Why regulation has not already been introduced, ten years after the Security Industry Act established a statutory framework for it.

It is extremely difficult to establish the core activities of PIs. The Security Industry Authority’s (SIA) research has identified in the region of 100 activities performed by PIs. Admittedly many of them overlap. The National Occupational Standards for Private Investigators Draft 1.9 (January 2006) published by Skills for Security identifies 15 core skills. These skills relate to the services provided by the small/sole proprietor agencies which make up the vast percentage of the industry rather than the more niche areas of investigation such as; Fraud; Industrial Espionage; Due Diligence etc favoured by the larger agencies.

It is suggested that there are 10,000 PIs operating in the UK. The two main trade bodies in the UK the IPI and ABI have a joint membership of less than 1000. IPI also caters for serving police officers and military police officers. There are tracing agencies that operate for debt collection companies which specialize in tracing absconding debtors. I suggest that there are less than 50 of these agencies with few employing more than 5 personnel. How many retired police officers are operating part time to just keep their eye in, or individuals who whilst conducting other security functions occasionally provide an enquiry service are unknown. I would suggest that there are less than 5,000 whose main function is that provided by a PI.

Until the recent publicity now the subject of the Leveson enquiry the activities of PIs were in the last 10 years not thought to be of a major concern to the public. Investigation no matter how it is packaged is an intrusion into a person’s privacy. That Intrusion has to be lawful; reasonable and proportionate. Article 8 Human Rights Act 1998(HRA). The lawful basis in most instances will be provided by the Data Protection Act 1998(DPA); Schedules 2 and 3. The unlawful activities of PIs began to wane when these Acts were introduced. Clients were less prepared to run the risk of processing the personal data supplied by the PI whose activities they were now responsible for. Unlawfully processed information could be challenged using breaches of Articles 8 and 6 (right to a fair trial) HRA. (Jones v University of Warwick (2003) EWCA Lord Woolf; Martin v Mcguiness 2003 ScotCS198 (July)2003 Lord Bonomy; McGowan(Appellant) v Scottish Water EAT (2005) IRLR 167.)

Conclusion.

It is my submission that the answers to this first question are. The number of individuals that would be caught by this legislation is unknown and is likely to be less than half that figure normally suggested. The documented unlawful activity of PIs in the past ten years is perpetrated by a small number of individuals and is not to the same extent as it was ten to thirty years ago. The activities of PIs are so wide and diverse it has been difficult to establish sufficient commonality between the activities.

Question 2

Whether the case for statutory regulation has been made, including the potential for harm to clients and subjects of investigations in the unregulated industry.

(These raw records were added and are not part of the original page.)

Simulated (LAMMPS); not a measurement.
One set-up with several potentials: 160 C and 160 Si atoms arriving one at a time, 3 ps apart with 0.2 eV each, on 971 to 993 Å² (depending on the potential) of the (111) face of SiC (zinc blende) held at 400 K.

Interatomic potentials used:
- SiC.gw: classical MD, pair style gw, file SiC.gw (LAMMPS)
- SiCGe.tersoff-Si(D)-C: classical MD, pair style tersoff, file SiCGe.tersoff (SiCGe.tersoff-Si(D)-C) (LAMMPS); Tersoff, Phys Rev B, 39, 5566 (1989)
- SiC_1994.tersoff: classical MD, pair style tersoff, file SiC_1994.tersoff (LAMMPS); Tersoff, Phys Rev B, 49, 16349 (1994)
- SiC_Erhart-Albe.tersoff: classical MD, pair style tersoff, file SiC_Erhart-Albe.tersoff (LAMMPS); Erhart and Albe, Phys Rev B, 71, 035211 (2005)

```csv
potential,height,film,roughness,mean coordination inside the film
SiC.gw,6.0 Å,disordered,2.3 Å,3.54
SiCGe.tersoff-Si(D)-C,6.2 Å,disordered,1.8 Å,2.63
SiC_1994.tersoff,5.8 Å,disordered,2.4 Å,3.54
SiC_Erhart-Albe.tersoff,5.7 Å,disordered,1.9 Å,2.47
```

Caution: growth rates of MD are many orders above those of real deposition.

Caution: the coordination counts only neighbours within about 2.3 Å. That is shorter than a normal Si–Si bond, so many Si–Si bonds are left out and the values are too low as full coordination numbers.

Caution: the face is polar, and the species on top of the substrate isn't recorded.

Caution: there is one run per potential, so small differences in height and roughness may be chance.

In 1971 Leslie Huckfiled MP lectured members of the ABI on the ease with which private information could be easily obtained about members of the public.

In 1973 a 28 man squad lead by Detective Chief Superintendent John Hemsley conducted an investigation into leaks to PIs of information from Banks; Car Registration Offices; the Police Criminal Record Offices. Eighteen Private Investigators were arrested. The outcome of all eighteen cases is unknown to the writer . It is known that five were convicted two of which were sent to prison.

Section 161 of the Criminal Justice Act 1988 was introduced as a direct result of unsolicited letters from PIs to Peers of the realm offering to sell information obtained from banks, credit card companies, Police National computer. Section 161 made it unlawful to obtain buy or sell information obtained from a computer by deception. At one stage the House of Lords considered an amendment to make it unlawful to obtain any information by deception. This amendment was later with drawn in view of a clause that was to be included in the Data Protection Directive 95/46 EC from which the DPA resulted.. That clause is section 56 much discussed in PI circles and prosecuted with some vigour by the Information Commissioner’s Office. (ICO)

Conclusion

Past governments of either persuasion did not consider that a strong enough case had been argued for the licensing of PIs despite a greater proliferation of unlawful activity from the 1960s through to the 1990s than there is today. The DPA section 56 specifically deals with information obtained by deception. This section can be enforced by a fine of up to £500,000. In the next three years we are likely to be faced with even stronger Data Protection Legislation. Which will curtail the illegal activities of PIs even more so than the current DPA.

Question 3

Whether compulsory licensing should be part of the regulation and, if so, whether it should include competency criteria.

Regulation without compulsory licensing would mean that the activity of investigation would be regulated. Therefore any one searching the internet for other than their own personal use is likely to be caught by the regulation. Surely this would mean that in-house research/investigation would be caught by this legislation? This is protecting the consumer from themselves

If Compulsory Licensing is part of the regulation then an investigator who traces debtors for a consumer credit company would need to be licensed under the Consumer Credit Acts 1974 and 2006; The Data protection Act 1998 (The correct term is notification and costs £35 per year.); The proposed legislation. I suggest that is a case of over licensing.

The Competency Criteria for a Process Server will differ greatly from that of a Fraud Investigator. To establish the Golden Thread of competency, a term often used by the SIA, for PIs would in my view be so simplistic as to provide little to no protection for the consumer.

Conclusion

At this stage of the discussion I have no other comments to make with regard to this question.

Question 4

The likely cost of regulation to Government and the Industry.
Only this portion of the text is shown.